A throttle controlling drum 48 is rotatably journaled on the shaft
45 and is axially moveable relative to it. The drum 48 has a keyed
recess 49 that is juxtaposed to a lug 51 formed on the lever 44. A
coil compression spring 52 encircles the pin 45 and normally urges
the drum 48 so that the lug 51 is spaced outwardly of the recess
49.
The drum 48 is connected to the wire 53 of a further bowden wire
assembly, indicated generally by the reference numeral 54. The
bowden wire assembly 54 is completed by a protective sheath 55 that
extends between the housing 43 and the powerhead 24 of the outboard
motor 23. As will be described in conjunction with FIG. 8, the wire
actuator 53 is connected to the throttle controlling mechanism of
the engine of the powerhead 24 in a conventional manner.
As has been described, the coil compression spring 52 normally
holds the drum 48 in a disconnected or unclutched state from the
lever 44. A mechanism is provided, however, for coupling or
clutching the drum 48 for rotation with the lever 44 so that the
single lever control mechanism 32 may control the throttle of the
engine of the outboard motor 23.
This coupling mechanism includes a control knob 56 that is exposed
through one side of the housing 43 and which has a hub portion that
is slidably supported on the pin 45. The hub portion of the knob 56
passes through a key shaped opening 57 in the housing 43. A key or
lug 58 is formed on the knob 56 for a reason to be described. The
lug 58 normally extends through a key shaped portion 59 of the
opening 57.
A threaded member 61 is threaded onto the inner portion of the knob
56 and engages an anti-friction collar 62 that is slidably
supported upon the pin 45. The coil compression spring 52 maintains
the drum 48 in engagement with the anti-friction collar 62 which
is, in turn, urged into engagement with the collar 61.
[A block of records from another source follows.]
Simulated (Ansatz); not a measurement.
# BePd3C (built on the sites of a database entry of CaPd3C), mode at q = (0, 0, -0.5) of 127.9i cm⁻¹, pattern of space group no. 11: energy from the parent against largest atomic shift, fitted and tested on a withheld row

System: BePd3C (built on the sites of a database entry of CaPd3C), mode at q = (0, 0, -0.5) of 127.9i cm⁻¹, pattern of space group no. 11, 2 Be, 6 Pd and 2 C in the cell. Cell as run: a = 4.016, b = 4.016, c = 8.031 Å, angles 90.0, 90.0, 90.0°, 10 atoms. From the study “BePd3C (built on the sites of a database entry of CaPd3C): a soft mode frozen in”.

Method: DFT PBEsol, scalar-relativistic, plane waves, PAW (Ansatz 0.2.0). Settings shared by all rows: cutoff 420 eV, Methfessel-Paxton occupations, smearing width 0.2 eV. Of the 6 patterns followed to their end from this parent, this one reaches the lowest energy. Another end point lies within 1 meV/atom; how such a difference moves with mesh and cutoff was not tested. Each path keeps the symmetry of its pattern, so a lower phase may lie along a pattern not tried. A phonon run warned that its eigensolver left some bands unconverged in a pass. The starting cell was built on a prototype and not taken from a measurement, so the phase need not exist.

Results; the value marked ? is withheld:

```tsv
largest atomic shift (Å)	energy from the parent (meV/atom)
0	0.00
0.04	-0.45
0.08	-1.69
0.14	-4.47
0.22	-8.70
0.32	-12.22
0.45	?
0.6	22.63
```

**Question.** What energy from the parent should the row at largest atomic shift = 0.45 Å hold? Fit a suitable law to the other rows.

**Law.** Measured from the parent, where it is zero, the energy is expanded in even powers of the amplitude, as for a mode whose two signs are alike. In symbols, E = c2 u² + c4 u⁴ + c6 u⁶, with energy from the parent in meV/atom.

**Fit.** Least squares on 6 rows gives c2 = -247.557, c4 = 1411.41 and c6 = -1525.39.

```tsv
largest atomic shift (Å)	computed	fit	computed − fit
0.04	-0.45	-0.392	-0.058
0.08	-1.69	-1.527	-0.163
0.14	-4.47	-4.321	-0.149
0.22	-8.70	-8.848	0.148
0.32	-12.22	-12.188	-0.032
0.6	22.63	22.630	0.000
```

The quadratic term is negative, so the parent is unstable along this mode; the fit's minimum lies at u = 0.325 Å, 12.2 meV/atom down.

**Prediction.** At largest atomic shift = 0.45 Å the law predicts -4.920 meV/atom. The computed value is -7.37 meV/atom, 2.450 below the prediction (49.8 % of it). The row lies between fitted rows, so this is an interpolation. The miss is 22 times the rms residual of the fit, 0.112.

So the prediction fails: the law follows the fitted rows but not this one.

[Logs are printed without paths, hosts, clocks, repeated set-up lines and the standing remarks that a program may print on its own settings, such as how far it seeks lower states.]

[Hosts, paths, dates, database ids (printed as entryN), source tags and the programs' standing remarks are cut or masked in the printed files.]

In order to engage the control lever 34 with the throttle actuating
wire 53, the knob 56 is urged inwardly against the action of the
coil spring 52 to the postion shown in FIG. 4. When the knob 56 is
thus moved inwardly, the lug 51 will be engaged in the recess 49 of
the drum 48 so as to rotatably couple the drum 48 with the lever
44. The knob 56 is then rotated so that the lug or key 58 moves
from the registry with the key shaped portion 59 of the key shaped
opening 57 into a position where it engages a detent recess 63
(FIGS. 5 and 6) of the wall 43. The coil compression spring 52 will
maintain the lug 58 in the recess 63 and thus prevent inadvertent
disengagement of the coupling mechanism.
When it is desired to disconnect the control of the engine speed by
the single lever control 34, the knob 56 is again rotated so that
it registers with the key shaped opening portion 59 and the coil
spring 52 then urges the drum 48 to the disengaged position as
shown in FIG. 3. Preferably, this is done when the engine is
returned to its idle condition and the lever 34 is in its idle,
neutral position.
The connection of the wire 53 to the throttle mechanism of the
engine of the outboard motor 23 is shown in FIG. 8 and will now be
described by reference to that Figure.
An internal combustion engine, which may be of any known type, is
indicated generally by the reference numeral 64. The engine 64 is
provided with a pair of carburetors 65, each of which has a speed
controlling throttle valve 66 journaled in its induction passage.
The throttle valves 66 are affixed for rotation with levers 67 by
means including adjusting screws 68 so as to adjust the relative
position of the lever 67 to the throttle valve 66. The levers 67
are connected to each other for simultaneous movement by means of a
link 69.
One of the levers 67 carries a follower mechanism 71 that is
engaged with a throttle controlling cam 72. The throttle
controlling cam 72 is supported on the engine 64 for pivotal
movement by means of a pivot pin 73.
The throttle controlling lever 72 is connected by means of a link
74 to a throttle control arm 75. The throttle control arm 75 is
journaled on the engine 64 by means of a pivot pin 76. The throttle
controlling wire 53 is connected by means of a clevis 77 and pivot
pin 78 to another arm of the throttle arm 75 for rotating the arm
and cam 72 to control the position of the throttle valve 66.
A throttle controlling drum 79 is also connected to the arm 75 and
is operated by means of wire actuators 81 which are connected in a
known manner to the twist throttle control 28. In this way, the
position of the throttle valve 66 can be controlled by either the
twist grip 28 or lever 34, as aforedescribed.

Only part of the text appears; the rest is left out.